Posted by: Mark Albert 29. August 2014

Visualizing a Record-Breaking Contribution

Cutting tool manufacturer Sandvik Coromant is planning to set a new Guinness World Record at the International Manufacturing Technology Show (IMTS). The record will represent the impact of manufacturing on the U.S. economy. Specifically, the company says that the manufacturing industry contributes more than $65,000 to the U.S. economy every second.  

On September 10, the world’s largest coin mosaic will be unveiled to help raise public awareness of the importance of manufacturing and show that manufacturing is a viable career option for present and future generations. The world record-breaking mosaic is intended to visually represent this amount in both design and total value of the coins.

The mosaic will be constructed in Soldier Field’s South Parking Lot A-2, located outside the East Building of McCormick Place at the IMTS Show. The mosaic will be available for viewing starting Tuesday, September 9 and will continue until the grand unveiling ceremony Wednesday, September 10 at 10 a.m.

“We want people to understand just how much money manufacturing contributes to the U.S. economy every second and this mosaic will be a fun way to visually bring that to life,” says Eduardo Martin, President Market Area Americas Sandvik Coromant. “It also helps the next generation of workers realize the vast opportunity that exists within our industry and see manufacturing as an advantageous career choice.”

To provide additional opportunities for students interested in careers in manufacturing, Sandvik Coromant, with help from several industry sponsors, will make a large donation to The Manufacturing Institute. This donation will help students take advantage of STEM education and help fund its summer camps, as well as other initiatives including “Dream It. Do It.” and “STEP Ahead,” a women-in-manufacturing initiative.
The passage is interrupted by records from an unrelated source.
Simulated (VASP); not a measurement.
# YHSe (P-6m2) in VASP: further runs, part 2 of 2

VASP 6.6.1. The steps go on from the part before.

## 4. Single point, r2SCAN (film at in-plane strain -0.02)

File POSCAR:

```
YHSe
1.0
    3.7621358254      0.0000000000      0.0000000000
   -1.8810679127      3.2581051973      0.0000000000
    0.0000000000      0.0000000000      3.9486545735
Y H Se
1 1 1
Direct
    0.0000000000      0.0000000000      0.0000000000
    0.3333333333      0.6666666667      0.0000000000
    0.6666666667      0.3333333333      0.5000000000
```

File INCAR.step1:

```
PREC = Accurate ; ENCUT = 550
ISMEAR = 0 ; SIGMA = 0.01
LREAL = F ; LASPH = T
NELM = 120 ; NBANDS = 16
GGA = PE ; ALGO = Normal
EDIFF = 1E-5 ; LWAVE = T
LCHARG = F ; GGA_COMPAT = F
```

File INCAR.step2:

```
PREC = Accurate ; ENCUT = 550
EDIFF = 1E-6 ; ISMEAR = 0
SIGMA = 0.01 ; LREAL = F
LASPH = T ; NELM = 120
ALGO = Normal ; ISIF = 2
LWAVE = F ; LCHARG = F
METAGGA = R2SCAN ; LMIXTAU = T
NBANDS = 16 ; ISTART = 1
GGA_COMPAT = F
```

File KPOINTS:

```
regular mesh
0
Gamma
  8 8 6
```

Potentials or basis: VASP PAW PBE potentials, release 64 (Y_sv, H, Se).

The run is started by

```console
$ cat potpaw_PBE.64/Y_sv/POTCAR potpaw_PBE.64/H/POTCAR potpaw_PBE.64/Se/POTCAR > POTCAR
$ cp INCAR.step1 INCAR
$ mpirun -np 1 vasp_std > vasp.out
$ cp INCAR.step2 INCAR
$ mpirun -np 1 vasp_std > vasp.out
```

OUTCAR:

“We were excited when Sandvik Coromant approached us with their idea and we encourage all show attendees and anyone in the area to stop by to learn more about the wide variety of career opportunities in manufacturing,” says Jennifer McNelly, president of The Manufacturing Institute. “We hope this effort will help future generations to see the manufacturing industry as a great career path and encourage them to take advantage of the opportunities that STEM-education provides.”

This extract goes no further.